Ports in NY, NJ grind to a halt after longshoremen strike

© David McNew
A work stoppage at Port Authority terminals in New York City and New Jersey has all but shut down some of the busiest ports on the East Coast. Over 4,000 longshoremen walked off the job on Friday as part of a strike against the Waterfront Commission.

Work at ports in Elizabeth, Newark, Jersey City, and New York City has ground to a halt, leaving overseas shipments stranded, WCBS 880 has reported. The Port Authority has closed terminals to incoming truck shipments as a result, which has caused heavy traffic jams.

The motives behind the strike are still unclear, as the organizations behind it, such as the International Longshoremen’s Association (ILA) and the New York Shipping Association, have yet to comment on the walk-off. However, an unnamed official for the ILA told NBC 4 NY that the strike was prompted by unresolved grievances the union had with the Waterfront Commission of New York Harbor exceeding its role in collective bargaining.

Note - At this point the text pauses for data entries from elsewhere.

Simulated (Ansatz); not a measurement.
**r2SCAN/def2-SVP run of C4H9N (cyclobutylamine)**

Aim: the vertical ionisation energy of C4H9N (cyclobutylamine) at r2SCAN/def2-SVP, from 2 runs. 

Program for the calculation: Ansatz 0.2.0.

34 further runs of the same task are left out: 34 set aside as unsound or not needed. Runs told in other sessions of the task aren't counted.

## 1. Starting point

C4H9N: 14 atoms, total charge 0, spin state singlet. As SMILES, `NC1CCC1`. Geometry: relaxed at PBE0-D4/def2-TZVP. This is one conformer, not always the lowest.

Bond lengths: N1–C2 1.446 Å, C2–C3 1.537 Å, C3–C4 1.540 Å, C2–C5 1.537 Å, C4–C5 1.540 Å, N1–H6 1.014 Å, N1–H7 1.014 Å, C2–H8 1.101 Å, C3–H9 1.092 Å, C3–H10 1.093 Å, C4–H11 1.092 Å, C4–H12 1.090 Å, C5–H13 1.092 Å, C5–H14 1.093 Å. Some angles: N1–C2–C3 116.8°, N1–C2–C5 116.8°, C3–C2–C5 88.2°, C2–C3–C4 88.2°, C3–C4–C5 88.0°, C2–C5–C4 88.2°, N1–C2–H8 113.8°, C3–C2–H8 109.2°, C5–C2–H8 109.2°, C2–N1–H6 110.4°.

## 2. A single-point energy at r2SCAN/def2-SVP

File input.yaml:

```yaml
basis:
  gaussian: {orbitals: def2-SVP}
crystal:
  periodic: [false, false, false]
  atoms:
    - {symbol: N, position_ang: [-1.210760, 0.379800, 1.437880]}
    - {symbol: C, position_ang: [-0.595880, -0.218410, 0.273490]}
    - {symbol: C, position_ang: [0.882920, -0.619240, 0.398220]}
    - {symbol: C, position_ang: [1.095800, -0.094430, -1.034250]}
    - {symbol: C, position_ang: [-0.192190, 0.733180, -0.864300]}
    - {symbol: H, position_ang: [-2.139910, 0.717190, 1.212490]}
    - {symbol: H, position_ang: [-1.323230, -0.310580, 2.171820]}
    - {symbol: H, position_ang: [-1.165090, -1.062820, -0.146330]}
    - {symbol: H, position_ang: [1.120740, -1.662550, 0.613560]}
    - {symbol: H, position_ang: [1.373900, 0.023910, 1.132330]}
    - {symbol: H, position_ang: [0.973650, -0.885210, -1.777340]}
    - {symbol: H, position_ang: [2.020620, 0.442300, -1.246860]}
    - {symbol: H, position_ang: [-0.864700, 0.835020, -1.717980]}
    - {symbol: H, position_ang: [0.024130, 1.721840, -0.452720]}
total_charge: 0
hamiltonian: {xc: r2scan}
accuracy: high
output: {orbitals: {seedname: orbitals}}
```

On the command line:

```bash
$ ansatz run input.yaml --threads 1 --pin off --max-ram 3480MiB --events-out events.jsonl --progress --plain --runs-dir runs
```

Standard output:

Some of the issues he named were regulations concerning time off following injuries and drug testing protocols. Jim McNamara of the ILA public relations team told NJ.com that the longshoremen “see the [Waterfront Commission] as a threat to their livelihood, making life miserable for longshoremen,” adding, “they have gone way beyond their role of licensing to break down the gains of the ILA.

The strike, which seemingly came out of the blue, didn’t just catch the Waterfront Commission off guard – even the workers were unprepared. Several told NBC 4 that they had gone to work on Friday as usual, but on arriving were told to await instruction. The peaceful walk-off then took place at around 10 am.

Officials from the Waterfront Commission do not seem amused by the strike. Phoebe Sorial, general counsel for the Waterfront Commission, told NJ.com that the strike is “an illegal walk-off. We did not hear about it beforehand and we don’t know why it’s happening.”

They are not alone in that.

I can tell you we don’t know why they walked off. It came as a surprise to everyone. We’re trying to ascertain what’s going on,” a spokesperson for the New York Shipping Association, which represents other types of dockworkers affected by the longshoremen’s strike, told NJ.com.

The ports affected are some of the busiest in the country. The Port Authority system receives nearly 30 percent of all cargo on the East Coast, NBC 4 NY reports. Meanwhile, the result has been felt by others involved in the shipping industry, with hundreds of truckers either idling at gates or stuck inside terminals, some of which are concerned about the effects of losing a day of work.

Yeah, a lot of money I lost,” Kennedy Twaits, a trucker, told NBC 4 NY. “Not only me. Everybody loses money here.